Research Hub
Evidence of Harm
Has Sweden's public exposure of personal data led to real harm? Yes. The public record now supports a careful but clear conclusion: personal data made available through Swedish people-search services has been used to identify, select, and map victims of crime.
What the official record shows
The strongest official evidence comes from the 2024 government inquiry Personuppgifter och mediegrundlagarna (SOU 2024:75). The inquiry states that data made available through search services — including name, address, age, family situation, and vehicle ownership — enables criminals to choose and map victims. It reports that the inquiry identified around fifty court decisions involving crimes where a major search service was used either to map victims or to reinforce threats.
This does not mean every crime against a Swede can be traced to a specific people-search site. But the overall pattern is no longer speculative.
Three documented categories of harm
The current evidence is strongest in three areas:
- Elder fraud and social engineering
- Burglary and address-based victim selection
- Threats, harassment, and mapping of public officials or other targets
Key verified examples
Around fifty court decisions — official inquiry
SOU 2024:75 states that the inquiry identified around fifty court decisions involving crimes in which a major search service had been used to map victims or underscore threats. More cases likely exist where search services were used but not explicitly named in the judgment.
Burglary case — shopping centre victim selection
The inquiry cites a case in which offenders used search services to select victims among people whose cars were parked at a large shopping centre, then committed burglaries in the victims' homes.
Elder fraud — bank cards drained
The inquiry cites a case where search services were used to identify elderly persons. Offenders posed as relatives and persuaded victims to hand over bank cards, which were later emptied.
Government conclusion — a public-safety issue
In November 2024 the Swedish Government stated that criminal networks can use search services to map potential victims for shootings, bombings, or fraud against the elderly. This is an explicit official acknowledgment that the issue is framed as crime-enabling infrastructure, not merely a privacy inconvenience.

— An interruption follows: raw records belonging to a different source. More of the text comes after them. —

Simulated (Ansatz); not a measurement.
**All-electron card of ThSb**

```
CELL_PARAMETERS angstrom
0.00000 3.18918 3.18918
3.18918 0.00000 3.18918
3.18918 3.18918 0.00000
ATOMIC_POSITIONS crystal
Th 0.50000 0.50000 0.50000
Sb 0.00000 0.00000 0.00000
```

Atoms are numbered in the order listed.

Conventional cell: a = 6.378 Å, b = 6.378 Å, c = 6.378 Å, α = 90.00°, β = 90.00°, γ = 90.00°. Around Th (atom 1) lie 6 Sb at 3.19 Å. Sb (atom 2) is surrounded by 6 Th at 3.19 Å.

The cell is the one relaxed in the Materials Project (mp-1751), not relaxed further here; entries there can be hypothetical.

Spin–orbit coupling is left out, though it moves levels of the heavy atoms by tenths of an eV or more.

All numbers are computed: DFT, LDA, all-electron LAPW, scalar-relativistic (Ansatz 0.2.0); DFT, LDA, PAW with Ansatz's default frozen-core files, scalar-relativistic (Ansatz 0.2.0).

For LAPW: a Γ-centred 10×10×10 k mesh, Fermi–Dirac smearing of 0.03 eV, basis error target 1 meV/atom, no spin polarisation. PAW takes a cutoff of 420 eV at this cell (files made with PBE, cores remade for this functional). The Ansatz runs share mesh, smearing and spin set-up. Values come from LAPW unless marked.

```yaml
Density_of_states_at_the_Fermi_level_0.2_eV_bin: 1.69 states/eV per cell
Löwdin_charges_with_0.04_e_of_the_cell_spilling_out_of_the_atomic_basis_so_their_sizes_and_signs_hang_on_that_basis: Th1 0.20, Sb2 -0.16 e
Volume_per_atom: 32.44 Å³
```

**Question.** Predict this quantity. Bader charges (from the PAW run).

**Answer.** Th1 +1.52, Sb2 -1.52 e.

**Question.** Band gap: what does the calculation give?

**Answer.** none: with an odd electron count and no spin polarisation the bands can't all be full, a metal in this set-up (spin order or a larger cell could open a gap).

What remains hard to prove
It is one thing to show that fraud, burglary, or harassment occurred. It is another to prove that a specific site — Mrkoll, Ratsit, Hitta, Eniro — was the direct source used in a given case. This site separates verified direct use, verified victims within a documented pattern, and broader authority findings about how the method works.
Why this matters
What once required effort, purpose, and friction can now be obtained instantly, at scale, and combined with social media, scam scripts, spoofed phone calls, and organized criminal workflows. The result is not just a privacy concern. It is a public-safety concern.